Malta publish bill for regulating cryptocurrencies
In a space that is currently unregulated and lacking certainty for operators and investors, the Maltese Government has issued the long-awaited bill regulating cryptocurrencies and crypto exchanges.
The Regulation of VFAs and VFA Services
The proposed law which was tabled before parliament this week proposes to regulate cryptocurrencies, termed Virtual Financial Assets (VFA) and related VFA services. The concept of a VFA under Maltese law will refer to any form of digital medium recordation used as a digital medium of exchange, unit of account or store of value that excludes electronic money, financial instruments and virtual tokens. This is intended to distinguish the concept of coins such as the popular Bitcoin, Ether and Litecoin amongst others, from other virtual assets that have no utility, value or application outside a limited platform and which cannot be exchanged for funds.
In a recently issued consultation paper, the MFSA is proposing a financial instrument test to determine whether a VFA would be considered as a financial instrument and thus falling under current financial services legislation, a virtual token which falls outside the scope of the proposed law or a VFA falling under this proposed Act.
The provision of VFA services is also regulated under this new Bill. The proposed rules will cover brokers, wallet providers, asset managers, investment advisors and market makers offering services related to cryptocurrencies. These activities will be subject to a licence to be issued by the MFSA as the competent regulatory authority.
Crypto-exchanges, referred to as VFA exchanges, have also been classified as a VFA service and are thus deemed to be a licensable activity. This will, therefore, regulate those exchanges converting fiat money (such as the Euro, USD, GBP etc) to cryptocurrencies (such as Bitcoin) and vice-versa, as well as those exchanges converting one type of cryptocurrency to another.
Initial VFA Offerings
One primary element of the proposed law is the regulation of ICOs which are termed in the bill as Initial Virtual Financial Asset Offerings. The lack of regulation worldwide has allowed the market to be infiltrated by fraudulent platforms allowing seemingly legitimate entrepreneurs seeking crowdfunding to accumulate millions of investor funds only to then disappear with that money and leaving bona fide investors in the dark.
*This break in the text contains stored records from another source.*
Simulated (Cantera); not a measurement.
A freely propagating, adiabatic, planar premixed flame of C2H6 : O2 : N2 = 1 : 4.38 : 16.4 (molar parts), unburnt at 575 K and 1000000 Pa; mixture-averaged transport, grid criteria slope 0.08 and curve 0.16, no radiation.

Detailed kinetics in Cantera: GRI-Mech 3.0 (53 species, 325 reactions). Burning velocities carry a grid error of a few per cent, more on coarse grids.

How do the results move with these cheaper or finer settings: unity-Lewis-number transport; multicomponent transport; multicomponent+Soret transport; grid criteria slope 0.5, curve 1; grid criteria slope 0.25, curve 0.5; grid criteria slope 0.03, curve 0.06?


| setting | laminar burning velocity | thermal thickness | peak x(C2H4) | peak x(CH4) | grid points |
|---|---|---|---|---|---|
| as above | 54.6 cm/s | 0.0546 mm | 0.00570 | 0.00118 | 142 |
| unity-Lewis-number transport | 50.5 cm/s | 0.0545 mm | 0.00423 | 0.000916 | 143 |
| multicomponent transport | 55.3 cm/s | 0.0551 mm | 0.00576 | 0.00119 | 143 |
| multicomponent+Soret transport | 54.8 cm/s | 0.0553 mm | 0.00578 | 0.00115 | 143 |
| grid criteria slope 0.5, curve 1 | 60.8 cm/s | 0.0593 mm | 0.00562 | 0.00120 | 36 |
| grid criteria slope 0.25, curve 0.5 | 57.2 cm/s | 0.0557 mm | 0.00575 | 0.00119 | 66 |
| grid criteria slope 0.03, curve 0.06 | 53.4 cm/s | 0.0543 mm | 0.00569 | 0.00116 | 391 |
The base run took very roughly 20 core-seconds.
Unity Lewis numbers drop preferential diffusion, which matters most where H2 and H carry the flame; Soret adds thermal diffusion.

As the cryptocurrency frenzy took the world by storm and Bitcoin reached unprecedented prices late last year, this brought with it an advent of unassuming investors placing their money not only on the value of cryptocurrencies but also by funding ICOs. The Dogecoin, which is a cryptocurrency featuring the Shiba Inu dog from the “Doge” Internet meme as its logo started off as a “joke currency” in 2013 but went on to reach a $1 billion market cap in January this year.
More than $5 billion was reported to have been raised in ICOs last year; more than 10% of these funds were deemed to have been lost or stolen in hacker attacks. Furthermore, Tokendata has estimated that 46% of last year’s ICOs have already failed. Numerous media outlets claim that it comes as no surprise that many of these ICOs were doomed to fail. This news may still have come as a shock to all those investors who cumulatively invested millions into these hopeful ventures only to then find that their investment was not secured as much as they assumed it would be.
The need for regulation and investor protection is therefore paramount. The proposed law outlines the requirements when offering VFAs to the public, including obligations when presenting advertisements and ensuing liability should any statements used be misleading, inaccurate or inconsistent.
The bill also outlines the information which must be included in a Whitepaper, which is a document presented upon an issue of VFAs to the public explaining the purpose behind an ICO, how funds collected will be used and who are the people behind the entity seeking funding. The aim of the Whitepaper is thus to offer clarity to potential investors on the proposed project while instilling trust and legitimacy in the minds of investors to fund it.
It remains to be seen whether the MFSA will impose any limits on the type and amount of investment in Initial VFA Offerings and VFA Services. In its Discussion Paper, the authority had suggested that it may limit certain investment in cryptocurrencies to professional investors only. This would inevitably impact cryptocurrencies and crypto-enthusiasts negatively and would stifle the crypto-funding investment pool for what essentially remains a platform for start-ups.
The VFA bill is one part of the proposed framework which envisages the creation of a Digital Innovation Authority, the voluntary registration of Innovative Technology Service Providers and the certification of DLT Platforms and related smart contracts categorised as Innovative Technology Arrangements.
These are exciting times for Malta as we are embracing the proliferation of new and emerging technologies to turn the island into a hub for digital technology innovation. The next step is for the authorities and service providers, on all levels, to adopt a pragmatic and not overly prescriptive approach to enable, and not stifle, technological innovation.
Disclaimer: This article is not intended to impart legal advice and readers are asked to seek verification of statements made before acting on them.